The full report contains more than 100 pages of data and analysis. Many of the trends are not, however, notably different from last year, with the jump in humanities Ph.D. students one of the exceptions. Here are some of the other highlights:

  • With the 1.8 percent increase in new graduate students last year, total graduate enrollment was about 1.74 million students. (Nearly three-fourths of graduate students across all disciplines are enrolled in master’s or certificate programs.)
  • Applications for graduate programs increased by 3.9 percent, with 39.5 percent of applicants being offered a spot.

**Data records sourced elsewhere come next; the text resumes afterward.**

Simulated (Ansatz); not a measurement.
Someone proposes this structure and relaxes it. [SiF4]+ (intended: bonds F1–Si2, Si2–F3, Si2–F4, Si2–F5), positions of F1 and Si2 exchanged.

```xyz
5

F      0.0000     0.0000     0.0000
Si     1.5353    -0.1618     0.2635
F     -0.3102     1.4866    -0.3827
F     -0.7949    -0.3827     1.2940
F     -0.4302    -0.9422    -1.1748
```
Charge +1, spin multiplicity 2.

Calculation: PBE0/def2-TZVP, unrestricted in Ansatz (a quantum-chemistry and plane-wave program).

  • First-time enrollment was up for black, Latino and American Indian graduate students, while slightly down for white students. While Stewart of the graduate council said she was pleased with those figures, she noted that much of the shift was due to increased enrollment in education programs (after a drop last year). A disproportionate number of minority graduate students are in education programs, so shifts there tend to have an impact on the total demographics of graduate schools.
  • The share of women appears to be continuing to grow in graduate education. About 58 percent of first-time graduate students are women. In the last year, women received 60 percent of master’s degrees and 52 percent of doctorates — marking the fourth year in a row that women have earned a majority of doctorates.
  • Different disciplines vary widely in their dependence on international graduate students. In the health sciences, 95 percent of new graduate students are U.S. citizens or permanent residents. The figure is 86 percent for the arts and humanities. But in engineering only 49 percent are U.S. citizens or permanent residents. In mathematics and computer science, the figure is just under 50 percent.